I am looking for a topology $\mathcal{T}$ on $\mathbb{Z}$, such that
- $(\mathbb{Z},+)$ is an abelian topological group,
- $(\mathbb{Z},\mathcal{T})$ is Hausdorff,
- there is no proper ideal $I:=n\mathbb{Z}, 1<n\in\mathbb{N}$, such that $I$ is open in $\mathcal{T}$,
or, alternatively, for a proof there is none. It would be nice for this topology to be locally compact, but not necessary.
I am perfectly aware that such a topology would not be "sensible" in a number of ways, eg we'd have a non-continuous quotient map $\pi_n: \mathbb{Z}\to\mathbb{Z}_n$ for some $n$, where $\mathbb{Z}_n$ is equipped with the discrete topology, or, to phrase it differently, such that the quotient topology on $\mathbb{Z}_n$ does not agree with continuous group operations. But I am not looking for a reasonable topology, but any topology at all.
For any topology satisfying the first two conditions, I know that one can construct open sets $U$ containing an infinite arithmetic sequence $a_n=kn$ for $k\neq 1$, where all elements $x\in U$ with $|x|<l$ are within that sequence for arbitrarily large - but finite - $l$. However, I haven't managed the final step in showing there must also be an open set containing only this sequence.

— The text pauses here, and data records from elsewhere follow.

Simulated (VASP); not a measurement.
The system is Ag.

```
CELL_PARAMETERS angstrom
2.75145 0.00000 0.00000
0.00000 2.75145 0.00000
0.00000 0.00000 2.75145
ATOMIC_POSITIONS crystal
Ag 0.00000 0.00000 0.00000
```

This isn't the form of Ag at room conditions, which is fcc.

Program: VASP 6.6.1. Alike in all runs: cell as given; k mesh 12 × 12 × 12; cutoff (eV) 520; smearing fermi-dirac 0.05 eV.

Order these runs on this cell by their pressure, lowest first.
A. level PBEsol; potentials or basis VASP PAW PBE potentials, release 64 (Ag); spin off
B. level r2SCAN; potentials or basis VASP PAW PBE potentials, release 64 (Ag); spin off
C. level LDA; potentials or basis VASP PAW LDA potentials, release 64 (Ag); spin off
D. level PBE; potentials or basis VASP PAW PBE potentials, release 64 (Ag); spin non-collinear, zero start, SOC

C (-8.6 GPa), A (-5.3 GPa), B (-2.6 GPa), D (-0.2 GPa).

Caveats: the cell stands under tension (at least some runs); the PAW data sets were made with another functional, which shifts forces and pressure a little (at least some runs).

I also tried something along the lines of taking some symmetrical neighbourhood $U$ of $0$ not containing $1$, and then choosing $V$ such that $V+V\subseteq U$ - if $V$ were to contain the minimal nonzero $a\in U$, then this would directly lead to an open ideal, but I can't see a way to force this.
I am starting to think that I might have overlooked something really, really basic here - or that the problem is a lot more complicated than I originally thought.